Tuesday, February 10, 2009

Honolulu Advertiser Editorial: Housing office gets it: Rehab is urgent need

The state of Hawai'i's stock of public housing units, both in quantity and quality, is a problem that should be attacked with the urgency often missing in government work.

So when leaders of the Hawai'i Public Housing Authority show determination to speed improvements to two major public housing projects, that shines as a bright spot among efforts to meet low-income housing needs.

Specifically, the authority has decided to press ahead with the requests for proposals to rehabilitate Kuhio Park Terrace and Kuhio Homes, two of Honolulu's largest — and most dilapidated — projects, totaling 748 units.

Ordinarily the authority would have first hired a consultant to make recommendations on the redevelopment plans. Travis Thompson, HPHA chairman, has said a consultant still may be retained for advice on the proposals that come in, and that would be a wise investment.

But he also rightly pointed out that given the pressing need, it's smarter to get the process moving quickly: The state has been sued over the conditions at the projects, and the heavy demand for the units will surely increase through the months of economic distress ahead.

An unsolicited proposal came in from Urban Housing Communities, a California developer, but the agency is casting a wider net in its request for proposals. Urban Housing's fee amounts to about 10 percent of development costs, and — judging by rehabs undertaken recently in other cities — public housing experts say that's high, considering that 25 percent of the units would be at higher rents.

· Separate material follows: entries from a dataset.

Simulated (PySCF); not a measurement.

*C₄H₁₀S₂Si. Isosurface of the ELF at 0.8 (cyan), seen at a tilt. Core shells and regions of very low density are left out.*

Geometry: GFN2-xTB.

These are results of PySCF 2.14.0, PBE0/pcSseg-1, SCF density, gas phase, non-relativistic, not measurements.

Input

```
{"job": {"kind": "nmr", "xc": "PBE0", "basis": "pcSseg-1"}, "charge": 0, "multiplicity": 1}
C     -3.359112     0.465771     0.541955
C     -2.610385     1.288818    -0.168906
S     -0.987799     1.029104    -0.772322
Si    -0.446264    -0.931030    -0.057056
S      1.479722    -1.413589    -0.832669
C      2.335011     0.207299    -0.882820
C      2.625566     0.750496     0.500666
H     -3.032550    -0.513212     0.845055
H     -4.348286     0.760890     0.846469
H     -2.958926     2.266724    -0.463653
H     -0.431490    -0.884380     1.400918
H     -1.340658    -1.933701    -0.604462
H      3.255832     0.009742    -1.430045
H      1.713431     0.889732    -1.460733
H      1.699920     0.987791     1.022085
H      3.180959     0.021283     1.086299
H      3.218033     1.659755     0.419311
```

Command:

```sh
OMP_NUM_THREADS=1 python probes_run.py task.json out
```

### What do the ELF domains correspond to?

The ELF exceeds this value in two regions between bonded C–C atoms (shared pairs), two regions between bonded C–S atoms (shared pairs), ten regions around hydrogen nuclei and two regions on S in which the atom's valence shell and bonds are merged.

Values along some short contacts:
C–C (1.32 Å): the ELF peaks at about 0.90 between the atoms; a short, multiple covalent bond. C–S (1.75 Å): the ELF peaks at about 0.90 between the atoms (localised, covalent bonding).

The fee the development company charges up front helps to offset its risk; the state must ensure that the security offered to existing tenants justifies that fee.

Also: The tenants should be brought into the planning process as early as possible. They need assurances about their housing security during a period of economic instability.

Finally, while other public-housing projects have not been targeted by a lawsuit, the state would be wise to use the same streamlined process to bring those up to standard, as well. The Kuhio upgrades, executed with guidance from success stories elsewhere, should serve as a model for bringing Hawai'i's public housing into the 21st century.